12 April 2021, The Tablet

Bruce Kent and Valerie Flessati receive Lambeth Award



Bruce Kent and Valerie Flessati receive Lambeth Award

Bruce Kent at an anti-racism march in 2014.
Janine Wiedel Photolibrary / Alamy

The Catholic peace campaigners Bruce Kent and Valerie Flessati have received a Lambeth Award from the Archbishop of Canterbury.

Former CND chairman and Catholic peace campaigner Bruce Kent received the Lambeth Cross for Ecumenism jointly with his wife Dr Valerie Flessati for “exceptional, tireless and lifelong dedication to the Christian ecumenical search for peace, both individually and together”.

The couple are both lifelong figures within the peace movement, playing leading roles in the Campaign for Nuclear Disarmament and the Catholic organisation Pax Christi. In the course of their work they tirelessly campaigned for the cause of worldwide peace in general, and against the proliferation of weapons of mass destruction in particular, cooperating across religious and denominational divides in the process. 

Bruce Kent was for some time a contentious figure, and left the priesthood due to tensions arising from his open criticisms of the Thatcher government in the 1980s. He refused to abandon the peace movement that he saw as central to his ministry. He married fellow campaigner Dr Valerie Flessati in 1988, and the couple have shared their work and lives ever since. 

The other recipient of the Lambeth Cross for Ecumenism was Jewish campaigner Elizabeth Harris-Sawczenko, former director of the Council of Christians and Jews, an interfaith organisation that campaigns on modern slavery, religious anti-Semitism, and the Israel-Palestine issue. 

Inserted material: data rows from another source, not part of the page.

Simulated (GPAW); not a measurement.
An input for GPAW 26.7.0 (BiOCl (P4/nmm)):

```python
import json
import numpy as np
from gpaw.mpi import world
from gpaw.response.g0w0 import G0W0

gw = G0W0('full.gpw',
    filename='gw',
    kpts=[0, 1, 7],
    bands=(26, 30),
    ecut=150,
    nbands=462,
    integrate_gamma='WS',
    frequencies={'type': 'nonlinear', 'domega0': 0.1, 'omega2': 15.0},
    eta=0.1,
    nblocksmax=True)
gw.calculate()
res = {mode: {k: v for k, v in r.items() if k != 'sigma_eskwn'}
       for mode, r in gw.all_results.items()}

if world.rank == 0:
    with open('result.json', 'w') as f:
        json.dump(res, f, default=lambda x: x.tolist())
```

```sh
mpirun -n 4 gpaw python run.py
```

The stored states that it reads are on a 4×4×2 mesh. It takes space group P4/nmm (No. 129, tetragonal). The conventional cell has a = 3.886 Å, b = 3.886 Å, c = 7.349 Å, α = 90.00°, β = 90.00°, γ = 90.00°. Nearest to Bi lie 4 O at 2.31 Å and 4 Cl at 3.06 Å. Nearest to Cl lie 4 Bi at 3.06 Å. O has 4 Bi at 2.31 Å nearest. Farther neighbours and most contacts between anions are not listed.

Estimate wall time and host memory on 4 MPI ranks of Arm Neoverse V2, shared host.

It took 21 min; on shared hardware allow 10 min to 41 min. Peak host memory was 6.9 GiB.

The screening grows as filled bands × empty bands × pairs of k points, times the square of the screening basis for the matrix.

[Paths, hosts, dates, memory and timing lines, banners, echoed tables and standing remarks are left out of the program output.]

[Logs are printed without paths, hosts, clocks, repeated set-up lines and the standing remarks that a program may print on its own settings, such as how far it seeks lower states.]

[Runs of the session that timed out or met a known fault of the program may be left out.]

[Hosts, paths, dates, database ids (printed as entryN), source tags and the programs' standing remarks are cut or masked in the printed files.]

Also honoured with a Lambeth Award was Isaac Borquaye, the rapper better known as Guvna B, “for being an outstanding, faithful and vibrant witness to Jesus Christ using his gifts and the medium of recording, performance and video to proclaim the good news”. Guvna B is one of the acclaimed black Christian recording artists in the UK, winning two MOBO (Music of Black Origin) awards in the gospel music category.

Born to Ghanaian parents on a London council estate, the 31-year-old rapper is also the author of two partly autobiographical books where he challenges the assumptions of both secular culture and ingrained stereotypes about race and masculinity.